Before anyone tries to exonerate Ming by blaming the rogue briefing on some lowly press officer, I don't think that whether or not this was "authorised" is really the issue. It should have been made absolutely crystal clear that the whole subject was in fact completely off-limits, and this Ming and his chief-of-staff Ed Davey clearly failed to do.
Had Ming made a closer study of the 1987 election campaign in which he was originally elected to Parliament, he would have realised why. The Alliance campaign that year was wrecked by the fact that David Steel and David Owen each gave different answers to the question - Steel saying it was "inconceivable" he could do a deal with Mrs Thatcher - still alive it seems - and Owen maintaining he could never work with Neil Kinnock.
Similarly, in 1992, all Labour's talk of PR in the last week of the campaign strengthened the impression that a Lib Dem vote was a vote for Kinnock, swinging vital votes back to the Tories at the eleventh hour.
Maybe Campbell was trying to follow the example of his predecessor-but-one Paddy Ashdown, who formally abandoned "equidistance" after that election and came clean about the fact that he wanted a coalition with New Labour. At the time, it made good politics, enabling the Lib Dems to benefit from the wave of tactical anti-Tory voting that swept the country in 1997 and, to a slightly lesser extent, in 2001.
But thanks to the phenomenon of "tactical unwind," those days are behind us now. It follows that positioning the Lib Dems too closely to either of the two main parties is likely to prove counter-productive, especially in what is likely to be a very close race.

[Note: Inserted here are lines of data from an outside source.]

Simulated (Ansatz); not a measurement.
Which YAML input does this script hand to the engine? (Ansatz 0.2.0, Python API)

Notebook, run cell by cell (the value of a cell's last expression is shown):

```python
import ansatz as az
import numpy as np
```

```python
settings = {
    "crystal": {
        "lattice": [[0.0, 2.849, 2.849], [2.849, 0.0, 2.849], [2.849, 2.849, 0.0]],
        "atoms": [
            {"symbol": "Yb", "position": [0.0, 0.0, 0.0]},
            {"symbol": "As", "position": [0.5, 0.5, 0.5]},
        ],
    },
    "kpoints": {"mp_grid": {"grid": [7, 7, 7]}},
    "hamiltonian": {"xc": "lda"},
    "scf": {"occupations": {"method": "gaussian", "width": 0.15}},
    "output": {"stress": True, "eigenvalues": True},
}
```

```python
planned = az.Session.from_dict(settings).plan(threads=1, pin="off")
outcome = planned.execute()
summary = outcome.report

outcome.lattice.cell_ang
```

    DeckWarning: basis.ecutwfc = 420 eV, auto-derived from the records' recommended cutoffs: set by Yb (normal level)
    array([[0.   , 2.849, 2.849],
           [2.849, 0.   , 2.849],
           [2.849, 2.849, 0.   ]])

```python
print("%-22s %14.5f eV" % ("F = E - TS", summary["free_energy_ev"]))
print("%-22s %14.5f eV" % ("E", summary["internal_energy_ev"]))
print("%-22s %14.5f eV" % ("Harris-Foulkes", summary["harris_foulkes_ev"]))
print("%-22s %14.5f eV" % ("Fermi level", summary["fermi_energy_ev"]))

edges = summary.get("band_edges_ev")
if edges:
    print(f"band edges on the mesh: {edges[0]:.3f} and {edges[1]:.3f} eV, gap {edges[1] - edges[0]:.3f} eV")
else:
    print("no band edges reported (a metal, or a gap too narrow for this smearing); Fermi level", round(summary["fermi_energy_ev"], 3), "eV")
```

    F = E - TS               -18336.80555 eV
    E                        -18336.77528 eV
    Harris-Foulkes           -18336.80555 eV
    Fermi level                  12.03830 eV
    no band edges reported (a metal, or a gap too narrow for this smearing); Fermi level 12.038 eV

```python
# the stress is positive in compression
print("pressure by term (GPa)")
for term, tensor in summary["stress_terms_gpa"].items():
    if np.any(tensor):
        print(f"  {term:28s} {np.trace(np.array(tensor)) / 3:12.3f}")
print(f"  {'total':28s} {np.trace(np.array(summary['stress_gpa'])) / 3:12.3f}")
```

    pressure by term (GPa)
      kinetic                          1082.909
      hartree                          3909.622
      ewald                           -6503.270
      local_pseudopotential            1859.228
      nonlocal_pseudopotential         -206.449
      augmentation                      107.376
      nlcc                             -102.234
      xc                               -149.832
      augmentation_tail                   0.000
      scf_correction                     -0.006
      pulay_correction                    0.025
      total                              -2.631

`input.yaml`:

It is clear that in some respects, the Lib Dems remain to the left of Labour, notably on Iraq. It is also fairly obvious that Ming Campbell is more of an ideological bedfellow with Gordon Brown than with David Cameron.
But that means they need to work doubly hard not to give the impression that a vote for Campbell is a vote for Labour. I can't imagine this being a mistake that Chris Huhne would have made.